Return the list of file paths.

Returns:

File paths or identifiers.

property n_files: int#

Return the number of files.

Returns:

Number of loaded files.

filter(*, files: str | Sequence[str] | None = None, participants: str | Sequence[str] | None = None) CHAT#

Return a new CHAT filtered by file path and/or participant regex.

Parameters:
  • files – Regex pattern(s) to include only matching file paths. Accepts a single string or a sequence of strings. Multiple patterns are OR’d.

  • participants – Regex pattern(s) to include only matching participant codes. Accepts a single string or a sequence of strings. Patterns are auto-anchored (full match). Multiple patterns are OR’d.

Returns:

A new filtered CHAT reader.

headers() list[Headers]#

Return file-level headers.

Returns:

A list of Headers, one per file.

participants(*, by_file: Literal[False] = False) list[Participant]#
participants(*, by_file: Literal[True]) list[list[Participant]]
participants(*, by_file: bool = False) list[Participant] | list[list[Participant]]

Return participants.

Parameters:

by_file – If True, group participants by file.

Returns:

Participants, optionally grouped by file.
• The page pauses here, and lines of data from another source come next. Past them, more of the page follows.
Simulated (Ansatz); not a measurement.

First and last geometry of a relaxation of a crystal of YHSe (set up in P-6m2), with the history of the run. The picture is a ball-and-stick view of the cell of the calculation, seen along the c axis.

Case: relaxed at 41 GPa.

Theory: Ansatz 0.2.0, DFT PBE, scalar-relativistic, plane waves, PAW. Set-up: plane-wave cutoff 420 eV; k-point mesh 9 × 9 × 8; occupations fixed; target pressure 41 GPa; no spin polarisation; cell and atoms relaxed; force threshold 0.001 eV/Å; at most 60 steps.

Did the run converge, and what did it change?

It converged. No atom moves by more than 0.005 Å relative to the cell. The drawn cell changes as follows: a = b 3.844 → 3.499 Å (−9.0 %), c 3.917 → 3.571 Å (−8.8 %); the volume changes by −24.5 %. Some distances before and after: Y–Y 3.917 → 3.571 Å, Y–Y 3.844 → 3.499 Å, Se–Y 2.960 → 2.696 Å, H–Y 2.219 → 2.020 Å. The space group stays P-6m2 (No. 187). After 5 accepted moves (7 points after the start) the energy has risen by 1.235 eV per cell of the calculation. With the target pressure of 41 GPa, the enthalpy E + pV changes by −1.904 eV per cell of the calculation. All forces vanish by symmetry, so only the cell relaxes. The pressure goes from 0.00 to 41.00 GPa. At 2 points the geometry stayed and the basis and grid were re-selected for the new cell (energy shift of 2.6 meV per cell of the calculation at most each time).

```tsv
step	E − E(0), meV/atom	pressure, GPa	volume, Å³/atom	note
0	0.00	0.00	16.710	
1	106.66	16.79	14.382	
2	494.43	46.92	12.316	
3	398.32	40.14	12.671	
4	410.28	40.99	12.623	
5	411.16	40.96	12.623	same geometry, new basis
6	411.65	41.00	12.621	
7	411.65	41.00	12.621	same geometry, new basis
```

languages(*, by_file: Literal[False] = False) list[str]#
languages(*, by_file: Literal[True]) list[list[str]]
languages(*, by_file: bool = False) list[str] | list[list[str]]

Return languages.

Parameters:

by_file – If True, group languages by file.

Returns:

Language codes, optionally grouped by file.

utterances(*, by_file: Literal[False] = False) list[Utterance]#
utterances(*, by_file: Literal[True]) list[list[Utterance]]
utterances(*, by_file: bool = False) list[Utterance] | list[list[Utterance]]

Return utterances.

Parameters:

by_file – If True, group utterances by file.

Returns:

Utterances, optionally grouped by file.

head(n: int = 5) Utterances#

Return the first n utterances with a formatted display.

Parameters:

n – Number of utterances to include.

Returns:

An Utterances object that displays as formatted text.

tail(n: int = 5) Utterances#

Return the last n utterances with a formatted display.

Parameters:

n – Number of utterances to include.

Returns:

An Utterances object that displays as formatted text.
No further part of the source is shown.